Driving volume through new use cases; increasing yield through value-added services. Visa's Network of Networks strategy amounts to a $185t opportunity in new flows between individuals, businesses, and governments. This is more than 10x the cash and check opportunity in consumer payments. Visa Direct, a global platform for real time payments enables Visa to go beyond C2B into new use cases such as P2P, B2C,B2B, and G2C. Moreover, Visa's Value-Added Services which aid with revenue diversification and differentiation also add more value to transactions, increasing yields.

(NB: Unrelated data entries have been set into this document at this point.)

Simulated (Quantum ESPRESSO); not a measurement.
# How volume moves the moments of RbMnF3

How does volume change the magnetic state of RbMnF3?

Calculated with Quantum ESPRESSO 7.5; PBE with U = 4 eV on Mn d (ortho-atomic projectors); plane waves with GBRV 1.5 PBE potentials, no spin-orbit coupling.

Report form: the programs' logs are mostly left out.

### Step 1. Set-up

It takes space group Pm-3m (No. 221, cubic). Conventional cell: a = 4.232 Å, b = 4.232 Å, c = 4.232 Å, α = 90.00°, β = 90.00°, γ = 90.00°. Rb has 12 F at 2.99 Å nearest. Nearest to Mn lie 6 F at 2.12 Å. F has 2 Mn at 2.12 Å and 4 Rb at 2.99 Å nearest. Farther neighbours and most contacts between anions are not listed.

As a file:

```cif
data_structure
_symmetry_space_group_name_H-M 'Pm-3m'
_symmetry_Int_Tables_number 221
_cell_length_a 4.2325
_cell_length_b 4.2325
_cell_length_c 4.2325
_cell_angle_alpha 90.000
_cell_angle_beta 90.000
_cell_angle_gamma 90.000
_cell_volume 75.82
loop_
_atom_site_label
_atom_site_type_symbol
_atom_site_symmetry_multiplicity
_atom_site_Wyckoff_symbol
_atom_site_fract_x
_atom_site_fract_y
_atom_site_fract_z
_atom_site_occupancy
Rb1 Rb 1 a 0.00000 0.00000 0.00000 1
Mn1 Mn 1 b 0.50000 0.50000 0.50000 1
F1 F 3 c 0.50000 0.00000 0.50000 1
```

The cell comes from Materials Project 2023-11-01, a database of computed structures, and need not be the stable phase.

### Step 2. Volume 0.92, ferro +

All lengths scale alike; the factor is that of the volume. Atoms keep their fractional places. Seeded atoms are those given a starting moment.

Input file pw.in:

High operating margins above 68% owning to strong competitive moat. Visa is the largest payment player in a lucrative oligopoly, with 42% of market share according to Nilson Report, and it reaps powerful network effects owning to the vast number of merchants and cardholders that it serves. By end-FY24, Visa's total payments and cash volume amounted to $15.7 trillion per year, which connected 4.3 billion credentials to more than 130 million merchants. In its two-sided platform business model, every cardholder or merchant that comes onboard with Visa creates incremental value for the other party, which in turn deters incumbents by creating high barriers to entry. Consequently, Visa enjoys high net margins in excess of 68% which are significantly higher than the vast majority of businesses.

Lift TP to US$400, Maintain BUY. Based on FY25F/26F EPS, we lift our target price to US$400, based on 33x PER (previously: 31x), and at a 13% discount to our target multiple of 38x PE for Mastercard. Consensus expects Visa's EPS to grow at a CAGR of 12.8% between FY25F-FY27F, slightly lower than Mastercard's earnings CAGR of 14.5% owing to Visa's larger scale. Given Visa's dominating position in the payments space and its outstanding net margins at 68%, we think its valuation of 33x FY24/25F PER is quite reasonable. Long term structural trends towards digital payments will be a key driver for Visa, reinforcing our BUY recommendation.


Key risks:
Regulatory risks. Operating in an oligopoly, Visa's dominance and its network fees have been under regulatory scrutiny. Any change in laws that affect payment networks such as Visa could potentially lead to significant losses in earnings.

Severe and prolonged recession. A severe, prolonged recession or changes in consumer spending could hurt the core business with lower volume fees.

BNPL displacing credit. BNPL growth may threaten credit as consumers shift from credit cards. However, Visa has developed its own BNPL product as a hedge.